Alabama Rules of Civil Procedure
Rule 18. Joinder of claims and remedies
(a) Joinder of claims. A party asserting a claim to relief as an original claim, counterclaim, cross-claim, or third-party claim, may join, either as independent or as alternate claims, as many claims either legal or equitable, or both, as the party has against an opposing party.
(b) Joinder of remedies: Fraudulent conveyances. Whenever a claim is one heretofore cognizable only after another claim has been prosecuted to a conclusion, the two claims may be joined in a single action; but the court shall grant relief in that action only in accordance with the relative substantive rights of the parties. In particular, a plaintiff may state a claim for money and a claim to have set aside a conveyance fraudulent as to that plaintiff, without first having obtained a judgment establishing the claim for money.
(c) Liability insurance coverage. In no event shall this or any other rule be construed to permit a jury trial of a liability insurance coverage question jointly with the trial of a related damage claim against an insured.
(dc) District court rule. Rule 18 applies in the district courts, except that (1) in Rule 18(a) the provision for joinder of legal or equitable claims is limited to the joinder of claims which come within the jurisdiction of the district courts, (2) Rule 18(b) applies in the district courts only within the limits of the jurisdiction of the district courts, and (3) Rule 18(c) is deleted.
[Amended 5-16-83, eff. 7-1-83; Amended eff. 10-1-95.]

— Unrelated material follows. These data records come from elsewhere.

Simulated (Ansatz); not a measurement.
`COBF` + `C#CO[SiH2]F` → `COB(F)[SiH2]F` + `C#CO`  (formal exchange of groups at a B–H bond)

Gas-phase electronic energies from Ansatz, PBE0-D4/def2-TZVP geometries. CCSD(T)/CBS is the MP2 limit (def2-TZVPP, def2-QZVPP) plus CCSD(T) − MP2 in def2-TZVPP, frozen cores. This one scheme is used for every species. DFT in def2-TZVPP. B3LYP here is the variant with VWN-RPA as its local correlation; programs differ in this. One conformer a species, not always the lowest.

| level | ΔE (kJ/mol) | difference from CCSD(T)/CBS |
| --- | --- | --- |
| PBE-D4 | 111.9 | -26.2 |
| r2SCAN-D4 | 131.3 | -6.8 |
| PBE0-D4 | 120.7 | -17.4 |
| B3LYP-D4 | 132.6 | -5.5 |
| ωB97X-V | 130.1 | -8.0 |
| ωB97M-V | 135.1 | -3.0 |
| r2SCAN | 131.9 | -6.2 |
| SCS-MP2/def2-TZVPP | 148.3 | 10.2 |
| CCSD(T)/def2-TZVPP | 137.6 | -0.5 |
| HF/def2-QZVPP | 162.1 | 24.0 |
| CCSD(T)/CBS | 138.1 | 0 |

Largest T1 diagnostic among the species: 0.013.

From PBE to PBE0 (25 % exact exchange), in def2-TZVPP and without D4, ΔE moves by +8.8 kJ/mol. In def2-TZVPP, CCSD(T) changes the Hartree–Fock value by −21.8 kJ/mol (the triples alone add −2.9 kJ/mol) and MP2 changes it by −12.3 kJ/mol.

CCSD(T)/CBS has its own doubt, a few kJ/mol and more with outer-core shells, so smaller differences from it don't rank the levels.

It has not hitherto been possible to join tort and contract claims, save where they arose out of the same transaction or related to the same subject matter. Code of Ala., Tit. 7, § 220; cf. Equity Rule 15. This limitation, which is irrelevant to the question of what actions may be conveniently tried together, is abolished. Rule 18(a) removes all such limitations. Where there is but one plaintiff and one defendant, there can be no misjoinder of claims. Atlantic Lumber Corp. v. Southern Pac. Co., 2 F.R.D. 313 (D.Or.1941). Nor can there be misjoinder of claims where multiple parties are involved if the parties are properly joined under Rules 13, 14, 19, 20 and 22. It is for the court, pursuant to Rule 42(b), to order separate trials as to particular claims or issues as will best serve convenience and avoid prejudice.
As to the effect of venue requirements on joinder of claims, see Rule 82(c).
Rule 18(b) is inserted to make it clear that in a single action a party should be accorded all the relief to which he is entitled regardless of whether it is legal or equitable or both. In respect to fraudulent conveyances the rule conforms to the provisions of the Uniform Fraudulent Conveyance Act, §§ 9 and 10. See McLaughlin, Application of the Uniform Fraudulent Conveyance Act, 46 Harv.L.Rev. 404, 444 (1933).
Rule 18(a) is comparable to Federal Rule 18(a) which was rewritten in 1966, not to make any basic change but to clarify language which had been the basis of restrictive construction. According to U.S.S.Ct. Advisory Committee, “the rules proceed on the theory that no inconvenience can result from the joinder of any two or more matters in the pleadings, but only from trying two or more matters together.” Federal Rule 18(a) as it formerly stood contains reference to Rules 19, 20 and 22. This language in the Rule dealing only with joinder of claims and remedies was the basis for a line of cases making the rule, in its operation, subordinate and subject to the requirements of Rule 20 dealing with joinder of parties. The progenitor of this line of cases was Federal Housing Adm’r v. Christianson, 26 F.Supp. 419 (D.Conn.1939), a case which has been suggested to be an incorrect construction of the Rule as it was originally written. See Wright, Federal Courts, p. 344 (2d Ed.1970). This construction was given credibility by the language of Rule 20(a) wherein the ambiguous word “them” was used. These cases construed the word “them” in Rule 20 to mean “claims” and, hence, found that Rule 20 spoke to claims as well as parties. The result was the incorporation by reference of Rule 20 requirements for parties upon Rule 18 requirements for claims. Since Rule 20 requirements were narrower, Rule 18 became more restricted than it would have been had Rule 20 never been carried in by reference. Rule 18 as now written seeks to eliminate this situation. The specific reference to other rules is eliminated. The inclusion of specific reference to compliance with other rules in the first place is dubious because it would appear to go without saying that each rule depends upon compliance with other rules. Otherwise, for example, each reference to a complaint should be coupled with the phrase “subject to compliance with requirements of Rule 12.” As a corollary measure, the word “them” in Rule 20 now reads, “these persons.” As a result, the joinder of claims under Rule 18 comes into play after examination for compliance with Rule 20 and satisfaction of Rule 18 requirements is measured without further reference to Rule 20. Of course, the Rule as now written commands the existence of the severance provisions of Rule 42(b), Separate Trials.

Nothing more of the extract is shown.